Mourns for Prosperous Bygone Days

contributed by

Richard Palmer

Montville is a settlement of a few houses but a mile and a half northeast
of the village of Moravia in Cayuga County

Syracuse Journal, May 11, 1910

Village Might Have Been Subject of Goldsmith's Poem

"A time there was when every rod of ground maintained its man;
For him light labor spread her wholesome store,
Just gave what life required, but gave no more;
His best companions, innocence and health;
And his best riches, ignorance and wealth. "

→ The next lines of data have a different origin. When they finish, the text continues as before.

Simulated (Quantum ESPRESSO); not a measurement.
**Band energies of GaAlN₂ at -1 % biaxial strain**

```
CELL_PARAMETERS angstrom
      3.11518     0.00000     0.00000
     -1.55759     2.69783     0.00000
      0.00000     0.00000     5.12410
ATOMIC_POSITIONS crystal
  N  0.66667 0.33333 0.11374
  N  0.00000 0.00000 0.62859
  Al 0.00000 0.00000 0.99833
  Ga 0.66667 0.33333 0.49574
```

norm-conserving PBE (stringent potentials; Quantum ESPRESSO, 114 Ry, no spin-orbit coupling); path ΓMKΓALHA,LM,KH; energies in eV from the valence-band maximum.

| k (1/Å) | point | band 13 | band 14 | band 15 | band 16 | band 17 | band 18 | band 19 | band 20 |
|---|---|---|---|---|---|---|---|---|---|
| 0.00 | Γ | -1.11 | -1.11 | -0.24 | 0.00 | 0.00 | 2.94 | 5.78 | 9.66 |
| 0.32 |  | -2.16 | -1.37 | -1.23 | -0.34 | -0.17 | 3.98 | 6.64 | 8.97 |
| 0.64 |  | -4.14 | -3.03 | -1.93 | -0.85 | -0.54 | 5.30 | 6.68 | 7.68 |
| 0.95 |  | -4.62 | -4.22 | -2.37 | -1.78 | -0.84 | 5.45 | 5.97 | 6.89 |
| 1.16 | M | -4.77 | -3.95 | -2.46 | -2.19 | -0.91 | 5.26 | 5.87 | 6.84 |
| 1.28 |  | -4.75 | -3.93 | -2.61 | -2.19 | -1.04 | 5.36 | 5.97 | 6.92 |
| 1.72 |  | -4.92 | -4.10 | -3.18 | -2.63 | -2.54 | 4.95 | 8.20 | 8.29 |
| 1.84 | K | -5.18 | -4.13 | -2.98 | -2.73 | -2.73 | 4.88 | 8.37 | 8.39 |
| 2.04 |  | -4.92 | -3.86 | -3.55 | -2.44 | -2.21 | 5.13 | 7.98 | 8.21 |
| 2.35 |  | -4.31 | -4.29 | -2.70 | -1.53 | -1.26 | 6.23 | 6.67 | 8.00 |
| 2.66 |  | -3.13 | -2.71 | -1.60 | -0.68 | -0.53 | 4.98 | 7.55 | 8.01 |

Goldsmith is supposed to have had Lissoy, near Ballymahan, in mind, when he thus wrote of 'sweet Auburn' in the "Deserted Village," but more likely it was a hamlet suburban to Moravia, 18 miles south of Auburn.

Certainly what Goldsmith says about 'desolation saddens all thy green' applies to it.

Montville was once a community or colony that might have taken a beehive for its emblem. Drones were unknown there. The nearest approach to it were Uncle Billy Parker, Jeremiah Hunt and Franklin Goodrich, men who had worked both long and hard, amassed a little property and were content to rest in old age.

Every other man was a worker, and not a few of the older sons were engaged in useful occupations. Such as were not employed in Selover & Williamson's spoke factory, perched there on a cliff overlooking the cataract that was not only fine to look at, but was of great value as a water power, were working for Baker & Galloup, or in some other avocation.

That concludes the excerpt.